Tacloban City was devasted by Super Typhoon Haiyan. International Labour Organization under a Creative Commons Licence

I remember it now as I remembered it then. The world went boom and, for many, came to an end. A typhoon named Haiyan made landfall in the Philippines on 8 November 2013.

Today, as then, my thoughts are there, in the province of Leyte in the southern part of the country, where almost 10,000 people died and thousands are still missing.

Stories of tears and prayers

Norma, a single mother who works as a domestic helper, remembers the nightmare, still as vivid as it was during the first hour. Norma hails from Leyte; she was born and bred there. She cried night after night after the typhoon. All communication lines were down. There was no way of knowing if her 14-year-old son, or her mother and father, with whom she had left her child, were still alive. Or if their makeshift house, with its tattered wooden roof, had made it through the storm surge.

She was 600 kilometres away in Manila when it happened, earning a living for her only son and the rest of her clan back home. Days passed and still she heard nothing. There was no word, nothing on the television or on the radio to say what had happened in their far-flung village in Carigara, Leyte.

She could not sleep; sometimes she forgot to eat. If she did manage to fall asleep, there were nightmares of a sea rising and wiping out a town. She could not go home, not yet anyway, even if she wanted to, because she had heard stories of riots and looting and destruction as those left behind struggled to survive.

And so she waited. And waited some more. After three weeks, she finally heard the news: her family was safe but their house was destroyed.

The news was not easy to take, but it was much better than the stories of the thousands who had lost everything and everyone.

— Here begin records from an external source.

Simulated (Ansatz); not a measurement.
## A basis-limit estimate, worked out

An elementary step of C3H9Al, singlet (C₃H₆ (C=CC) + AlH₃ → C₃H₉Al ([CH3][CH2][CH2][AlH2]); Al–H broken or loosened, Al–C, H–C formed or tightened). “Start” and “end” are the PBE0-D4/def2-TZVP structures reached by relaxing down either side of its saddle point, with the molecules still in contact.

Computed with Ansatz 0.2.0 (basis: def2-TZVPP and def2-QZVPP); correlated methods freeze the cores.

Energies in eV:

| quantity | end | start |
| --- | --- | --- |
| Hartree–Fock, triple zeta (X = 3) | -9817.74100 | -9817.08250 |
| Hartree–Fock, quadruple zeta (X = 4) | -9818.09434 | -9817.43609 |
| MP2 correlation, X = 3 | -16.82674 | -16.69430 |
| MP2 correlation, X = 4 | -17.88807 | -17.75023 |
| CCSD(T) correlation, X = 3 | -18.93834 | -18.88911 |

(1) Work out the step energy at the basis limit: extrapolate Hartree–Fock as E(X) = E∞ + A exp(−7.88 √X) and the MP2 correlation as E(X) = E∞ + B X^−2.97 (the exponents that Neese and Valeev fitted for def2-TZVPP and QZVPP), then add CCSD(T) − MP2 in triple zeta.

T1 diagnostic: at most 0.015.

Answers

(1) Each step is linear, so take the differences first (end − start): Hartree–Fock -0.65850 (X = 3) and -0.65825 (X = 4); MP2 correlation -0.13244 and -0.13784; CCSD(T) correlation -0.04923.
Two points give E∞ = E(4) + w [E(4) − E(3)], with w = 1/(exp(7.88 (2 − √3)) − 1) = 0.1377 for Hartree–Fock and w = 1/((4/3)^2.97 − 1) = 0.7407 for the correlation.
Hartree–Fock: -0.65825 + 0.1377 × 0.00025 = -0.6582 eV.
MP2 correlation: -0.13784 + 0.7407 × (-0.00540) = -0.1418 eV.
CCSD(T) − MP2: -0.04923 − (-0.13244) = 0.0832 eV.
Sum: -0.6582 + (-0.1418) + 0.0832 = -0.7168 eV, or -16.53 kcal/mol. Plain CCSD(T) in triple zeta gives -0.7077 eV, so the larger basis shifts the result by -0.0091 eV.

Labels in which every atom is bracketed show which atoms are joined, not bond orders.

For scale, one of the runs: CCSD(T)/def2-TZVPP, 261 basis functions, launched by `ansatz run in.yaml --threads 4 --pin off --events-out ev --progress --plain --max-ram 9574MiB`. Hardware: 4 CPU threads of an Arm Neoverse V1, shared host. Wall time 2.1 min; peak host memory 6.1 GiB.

Haiyan was all that and more.

Rebuilding lives

One year on, the government is still rebuilding a province that was wiped out but the reconstruction is way too slow, dragged down by politics and corruption, say many of the survivors.

The government still needs to find suitable land for at least 14,500 people who were promised new homes in areas that are safer and further away from the coastal areas where residents are vulnerable to another environmental catastrophe.

According to government statistics, about 3,000 people are still living in tents in Tacloban, the capital of Leyte. The tents were supposed to be temporary, says the city mayor Alfred Romualdez, nephew of former First Lady Imelda Marcos. He blames the delay on a lack of suitable land to build houses that can withstand winds of 250 kilometres per hour.

‘One year after typhoon Haiyan, we are back – but only about 50 per cent,’ he said in a report by Reuters.

Climate change disaster

Tragically, Haiyan is unlikely to be the last devastating typhoon to hit the Philippines, or any other country, as the global climate crisis intensifies.

The result is that more destructive storms and similar environmental catastrophes are bound to happen.

‘Scientists have warned for decades that pumping greenhouse gases into the atmosphere has and will continue to cause global average temperatures to rise and the result will be more and more extreme weather events,’ says Kristin Casper, a Legal Counsel for Campaigns and Actions at Greenpeace International in an article on the changing climate.

The culprit? The entire capitalist system and its greed for profits by making consumers consume more and more.

The result is an increasingly dirty world that is wreaking extreme pollution on the environment.

To borrow the words of Filipino documentary photographer Jes Aznar in his essay ‘Consumed’, poor countries like the Philippines are once again on the frontline of things.

‘Indeed, we are nothing but a market for surplus goods and capital, an assimilator of hegemonic culture, and an unwilling victim of the effects of greenhouse gases produced by industries. Capitalism’s relentless need to produce more products and profit has finally come to terms with the striking reality – we consume and become consumed, and the great industrialization’s effect on the environment has and will give a huge blow to poorer countries like this one,’ says Aznar, who covered the wrath of Haiyan when it struck a year ago.

Meantime, ‘at the ground zero of this realization, people are still trying to rebuild, with a majority still preoccupied with survival and the will to move on,’ he says.